\Beginning in 2027, Senate Bill 551 will ensure that retailers and restaurants can’t offer any form of plastic bags to customers at check out.

That’s already true for most single-use plastic bags because of a bill lawmakers passed in 2019. But the law left open the option that stores could offer slightly thicker plastic bags that are considered reusable — but that critics say are often tossed.

SB 551, does away with that loophole, making bags made of recycled paper the only option stores and restaurants now have. The bill does not impact grocers’ ability to offer plastic bags for bulk goods, raw meat or some other items.

This is not nearly the slam-dunk that Democrats in the Oregon legislature believe it to be. As per usual, the truth is a lot more nuanced. A ban of so-called “single-use”—everybody I know used them at least twice—plastic bags has two advantages:

  1. A ban significantly reduces litter and, in particular, maritime pollution. 
  2. It reduces non-biodegradable waste. Plastic bags don’t decompose—they break into microplastics.

That’s not nothing, but we need to acknowledge that it’s a trade-off:

  1. Most alternatives to plastic bags require more energy and resources. You’d have to use a cotton tote thousands of times to breakeven in terms of the carbon footprint. You’d have to reuse a paper bag 43 times. 
  2. Because the “single-use” plastic bags were actually used as trash liners or for pet waste, people have to buy thicker plastic bags as a substitute, off setting environmental gains. In fact, plastic bag bans reduce visible waste but increase CO2 emissions because of this. 
  3. “Single-use” plastic bags are both wildly convenient and versatile. A ban adds friction to a lot of people’s lives.

The best alternative, and environmentally speaking it’s not close, is actually the Costco solution: Boxes. Why boxes?

  1. It’s reused packaging from boxes used to ship products to stores.
  2. There’s no new production cost, so environmentally it’s sound.
  3. Cardboard is highly recyclable and breaks down readily if littered.

Undoubtedly, this is less convenient. Boxes are frequently awkward with no handles. But it’s easily the best solution environmentally, and it can’t be argued that it won’t work: Costco already does it and has done it for years.

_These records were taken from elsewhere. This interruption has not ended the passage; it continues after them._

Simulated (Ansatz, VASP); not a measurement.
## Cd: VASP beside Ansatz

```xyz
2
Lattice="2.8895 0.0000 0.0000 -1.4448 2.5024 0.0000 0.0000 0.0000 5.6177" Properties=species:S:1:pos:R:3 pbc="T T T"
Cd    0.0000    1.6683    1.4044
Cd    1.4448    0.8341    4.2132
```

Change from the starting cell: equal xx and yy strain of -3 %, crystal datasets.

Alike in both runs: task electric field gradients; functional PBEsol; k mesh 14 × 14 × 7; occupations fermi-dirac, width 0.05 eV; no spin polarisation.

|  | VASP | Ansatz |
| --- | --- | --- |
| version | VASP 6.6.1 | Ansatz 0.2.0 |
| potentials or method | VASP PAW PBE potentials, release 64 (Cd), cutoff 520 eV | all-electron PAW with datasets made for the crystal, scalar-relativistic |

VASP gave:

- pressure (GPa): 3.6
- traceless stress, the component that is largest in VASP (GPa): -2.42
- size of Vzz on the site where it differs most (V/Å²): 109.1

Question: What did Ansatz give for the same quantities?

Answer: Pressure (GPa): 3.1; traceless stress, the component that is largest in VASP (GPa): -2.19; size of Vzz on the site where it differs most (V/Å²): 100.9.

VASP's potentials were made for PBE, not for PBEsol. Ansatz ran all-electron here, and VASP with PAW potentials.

So what should the legislature have done? Incentivize box use by retailers and tax single use plastic bags whilst using the funds toward environmental damage mitigation. Ban single use plastics, but do it along waterways. Geographically targeted bans deliver a greater environmental return per enforcement dollar while avoiding unnecessary regulation in low-risk areas (dry, inland, rural zones). Cover the Coast and the Willamette Valley. For geographic and populations reasons, Eastern Oregon doesn’t really benefit from a plastics ban—all it does it give those folks another example of meaningless governmental intrusion into their lives (and they’re not wrong).